The Lochner decision, in which the U.S. Supreme Court invalided basic economic legislation on constitutional grounds like the "freedom of contract" is widely regarded as a low point of U.S. Supreme Court jurisprudence.
The U.S. Court of Appeals for the D.C. Circuit has made a similar decision in the Murphy case. It held that the subsection of the Internal Revenue Code that provides that fails to exclude from income non-physical personal injury damages (which not in lieu of lost wages) is unconstitutional as exceeding the power of Congress to tax income under the 16th Amendment because this is not income.

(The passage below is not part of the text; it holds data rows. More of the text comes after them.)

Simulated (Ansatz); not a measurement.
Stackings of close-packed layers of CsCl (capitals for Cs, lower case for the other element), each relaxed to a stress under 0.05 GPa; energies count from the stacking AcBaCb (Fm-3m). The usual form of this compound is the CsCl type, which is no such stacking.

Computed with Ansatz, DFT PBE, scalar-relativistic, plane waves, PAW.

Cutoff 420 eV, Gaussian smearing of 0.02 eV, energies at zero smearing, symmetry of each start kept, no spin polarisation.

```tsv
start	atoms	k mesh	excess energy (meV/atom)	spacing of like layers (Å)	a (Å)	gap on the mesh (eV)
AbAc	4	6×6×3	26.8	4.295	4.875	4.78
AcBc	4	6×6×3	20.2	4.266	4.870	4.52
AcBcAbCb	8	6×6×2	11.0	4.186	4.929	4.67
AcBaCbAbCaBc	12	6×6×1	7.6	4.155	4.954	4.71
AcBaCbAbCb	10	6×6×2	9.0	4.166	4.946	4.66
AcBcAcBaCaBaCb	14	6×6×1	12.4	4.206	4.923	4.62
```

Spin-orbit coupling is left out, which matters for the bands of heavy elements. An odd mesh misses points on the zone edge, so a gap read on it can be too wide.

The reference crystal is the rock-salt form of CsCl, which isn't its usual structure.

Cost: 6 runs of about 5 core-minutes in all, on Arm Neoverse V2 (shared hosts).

Almost everyone in the academic community and community of tax lawyers finds this notion absurd, the stuff of crackpot tax protestors, rather than an unanimous panel of judges on one of the most prestigious appellate courts in the land. Simply put, Congress has always been granted wide discretion to determine what is and is not income. There was not a consensus about it at the time the 16th Amendment was adopted. There is not a consensus about it now. And, even if it isn't an income tax, it might be some other kind of valid tax that Congress has the power to impose. The broad authority of Congress to define income was set forth by the U.S. Supreme Court in the Glenshaw Glass case in 1955 and has become settled law. As Professor Maule notes tax provisions have been declared unconstitutional excactly twice since the 16th Amendment was adopted. Once in 1920, and once in 1972. The 1972 ruling arose from the fact that the provision in question distinguished between unmarried men and unmarried women in violation of equal protection principals.
Professor Maule also correctly notes that if this kind of receipt of funds is not income, then it still isn't a constitutional question. Section 61 say "income" is subject to taxation, and Section 104 (the provision held unconstitutional) states that certain things that could be considered income still don't count. If something is not income under the 16th Amendment, then the correct holding is to interpret Section 61 of the Internal Revenue Code to hold that the money received is not part of gross income, not to declare Section 104 unconstitutional.
The D.C. Circuit Panel's argument is that these damage awards are neither a "gain" nor an "accession to wealth", and hence not income because it merely restores to her human capital that she has lost, based largely on dicta in the Glenshaw Glass case that noted a distinction made under the income tax laws at the time between compensatory damages in tort (then excluded from taxation), and punitive damages in tort (then taxable). But, the notion that this dicta imposed a constitutional boundary on what Congress could tax has never previously been established.
Part of their problem is that they misjudge the status quo. The status quo is not pre-injury. The tax law has, without constitutional objection, never allowed anyone to take a deduction strictly for suffering emotional distress, which the reasoning of the case suggests is a constitutional requirement on the tax code. Yet, to think that any bad day entitles you as a matter of constitutional law to a tax deduction is absurd.
The true status quo is where the litigant sits on the day before the damages award is awarded. On that day, if the litigant loses her case, she gets nothing, which is all she has received since the day of her injury, preserving the status quo. If she wins her case, she gets an award, making her better off. But, it is not the injury itself that causes her to gain wealth, it is the winning of a lawsuit as a result of the injury.
Either the U.S. Supreme Court, or the en banc D.C. Circuit, sitting en banc, could reverse, and this is a likely case for such treatment.